This has been happening to me repeatedly for years, usually in online communities focused around shared hobbies (forums, reddit, discord, etc.) and I just don’t get what the deal is. Typically what happens is this:

Something is being instructed or explained, and the wording is ambiguous or doesn’t match what I observe. For a concrete example let’s say there’s a situation like this when dealing with software: “program X is separate.” But to a layman user like myself seeing that I am required to have program Y to run program X, it does not appear separate. My observation isn’t matching the explanation, so I ask for clarification. I get the same phrase parroted back. I point out where I’m confused because that statement does not match my observation. I get treated like an idiot, and the person explains “program X is separate, that does not mean it’s standalone.” I point out that to a layman like myself “separate” and “standalone” carry the same functional meaning. The person then insults my intelligence. I say that I don’t appreciate being insulted and talked to so condescendingly. Then multiple people in the community, including the moderators, come out to mock me, ridicule me, and tell me that I’m the one being unreasonable and a trouble maker.

So I leave. I migrate to a different hobby community. Eventually the same problem comes up again. Repeat ad nauseam.

What is going on here and why won’t it stop? I’ve tried phrasing my questions as politely as I can and being non-confrontational, and that doesn’t help. The only common denominator(s) I can find are that the people I’m communicating with deal with niche things with niche terminology that, while specific to them, can be very general to regular people like me, but every group of those niche people I interact with seems to assume everyone knows or should know everything they know, and when someone doesn’t they explode.

4 comments
  1. I think you are kind of describing the curse of knowledge https://en.m.wikipedia.org/wiki/Curse_of_knowledge. But here’s the deal, some people like hoarding knowledge and enjoy making you feel stupid, some people just don’t know how to share their knowledge, and some people enjoy teaching and remember what it’s like when they first started. The last type is rare. The other thing, and this is important, you have to show you did some research before asking the question. Otherwise people just think you’re lazy. It can take quite a bit of effort to help people, and you’ll get better responses if you demonstrate you at least tried. You might be doing this, I’m just stating the obvious.

  2. You sound aggressive in your explanations. You are probably coming off as a know-it-all that isn’t open minded to new knowledge. If I am explaining something to you that I know and you don’t, I don’t want to have an argument with you. If you keep telling me I am wrong or that the terminology doesn’t mean what it means, I will lose interest in helping you.
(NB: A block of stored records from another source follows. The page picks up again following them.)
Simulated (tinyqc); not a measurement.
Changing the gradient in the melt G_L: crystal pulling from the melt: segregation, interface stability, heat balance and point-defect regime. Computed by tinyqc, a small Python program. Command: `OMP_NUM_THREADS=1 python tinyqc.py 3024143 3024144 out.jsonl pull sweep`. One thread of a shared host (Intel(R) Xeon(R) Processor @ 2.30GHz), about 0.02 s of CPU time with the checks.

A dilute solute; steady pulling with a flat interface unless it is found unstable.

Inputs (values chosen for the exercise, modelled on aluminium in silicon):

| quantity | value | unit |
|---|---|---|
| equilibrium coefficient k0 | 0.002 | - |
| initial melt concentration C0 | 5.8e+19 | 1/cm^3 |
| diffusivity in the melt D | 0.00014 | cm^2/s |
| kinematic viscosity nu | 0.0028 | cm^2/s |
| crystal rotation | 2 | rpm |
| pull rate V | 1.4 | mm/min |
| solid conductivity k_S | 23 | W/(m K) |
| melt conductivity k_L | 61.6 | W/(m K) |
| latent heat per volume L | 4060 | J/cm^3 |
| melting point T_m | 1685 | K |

    What you should be doing if you don’t understand something is ask questions about what you don’t understand from a place of learning instead of a place of knowing. Your examples are you asking from a place of knowing, and no amount of explanation will help you because you already know. It is not uncommon for terminology in a field to not make sense or conflict with laymen terminology, for example. You arguing that point shows that you aren’t genuinely interested in learning anything and are just trying to get attention and flex your own knowledge.

  3. >For a concrete example let’s say there’s a situation like this when dealing with software: “program X is separate.” But to a layman user like myself seeing that I am required to have program Y to run program X, it does not appear separate…

    If this is how a lot of these conversations go, then it sounds like you’re getting overly bogged down in semantics and pressing these points too far, which is alienating the people who are trying to explain things to you. I don’t know how seriously to take this example, but in this scenario it sounds like program X and Y are indeed separate programs. The fact that you need one to run the other properly doesn’t change the fact that they’re separate.

    In this situation, it would make more sense to make a mental note that you need program Y to run program X correctly and move on rather than to keep trying to convince the other person to change how they speak to accommodate your viewpoint.

    Also, remember that people tend to be less empathetic online than they are in person, so you need to be more mindful of how you talk to people to not wear out their patience.